Scientists at the University of Reading are working with the UK government and aid agencies to provide the latest flood forecasting information for Mozambique. The University’s FATHUM (Forecasts for Anticipatory Humanitarian Aid) project uses the Global Flood Awareness System (GloFAS) – part of the Copernicus Emergency Management Service – to inform decisions on where and when to mobilise relief and aid efforts in East Africa. Professor Hannah Cloke writes about the ongoing work in Mozambique, and Siobhan Dolan and Louise Arnal explain the current situations in Canada and Italy, where similar forecasts could be the difference between life and death.
Floods of the scale that are currently ravaging Mozambique are devastating for communities. The huge amount of rain that has been dumped by Cyclone Kenneth on already wet ground has nowhere to go other than to run straight down slopes, tearing apart buildings, roads, crops and anything else in its way.
Stories are emerging from aid agencies about the difficulty in reaching remote and vulnerable communities that have been cut off by rising waters and roads that are impassable.
This shows the vital importance of scientists working with aid agencies to give them the best possible forecasts for extreme weather and floods so that they can help communities prepare and even deliver life-saving aid, sometimes before a storm has even begun to form.
University of Reading scientists have been working with the UK government, forecasters, and aid agencies to provide the best data possible.
Floods will always happen, but as climate change makes extreme downpours more likely, and people move into areas vulnerable to floods, we will need better early warning systems more than ever.
Siobhan Dolan, a doctoral researcher in hydrology who works on flash flood risk at the University of Reading, said:
“The current flooding in the Southern Quebec region of Canada has put this area of the country in a state of emergency. The cities of Montreal and Quebec City are undergoing large evacuations and there has already been a fatality.

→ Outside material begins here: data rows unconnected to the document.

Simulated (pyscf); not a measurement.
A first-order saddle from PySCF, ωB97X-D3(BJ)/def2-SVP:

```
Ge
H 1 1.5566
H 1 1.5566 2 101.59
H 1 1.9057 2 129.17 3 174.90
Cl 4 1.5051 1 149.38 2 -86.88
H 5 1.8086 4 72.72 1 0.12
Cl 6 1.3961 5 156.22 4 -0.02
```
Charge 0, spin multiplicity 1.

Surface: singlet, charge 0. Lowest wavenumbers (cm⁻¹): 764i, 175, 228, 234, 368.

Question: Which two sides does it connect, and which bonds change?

“Canada has been experiencing more extreme weather events and floods these past few years – this area also flooded in 2017. It is likely to continue to experience more and more extreme storms and floods in the coming years due to climate change. Last year the amount of water running through the river was almost half of what there is today, showing the fluctuating water levels.
“Flood forecasting systems have a large part to play in the future of all countries. Using these forecasts, we can begin to prepare for flood events before the event, and even distribute emergency aid before the dangerous event occurs, spending less on recovery and more on mitigation.
“Forecast based financing and increasing the skill of early warning systems and forecasts is a priority for all facing the climate emergency ahead.”
Louise Arnal, a hydrology researcher at the University of Reading, who works on European flood forecasting, said:
“The floods currently affecting parts of Italy and around the Adriatic are a combination of flash floods from very intense rainfall and coastal flooding.
“While this part of the world is better prepared with infrastructure and relief services than less-developed countries, floods on this scale are still potentially lethal and incredibly costly. Communities can take years to recover to incidents which can occur in a matter of a few days or even hours.
“It’s important to give people, businesses and authorities the most detailed advance warnings possible, so they can take action and get out of harm’s way when floods hit. This is where our scientific research is helping people who are effectively on the front line of flooding hazards.
“It is difficult to attribute any individual event to climate change. But research has shown how a warmer atmosphere holds more water, meaning the potential for more intense downpours is increased. In addition, in many parts of the world changes to weather patterns could bring more damaging storms or greater overall rainfall, also increasing the chances of flooding.”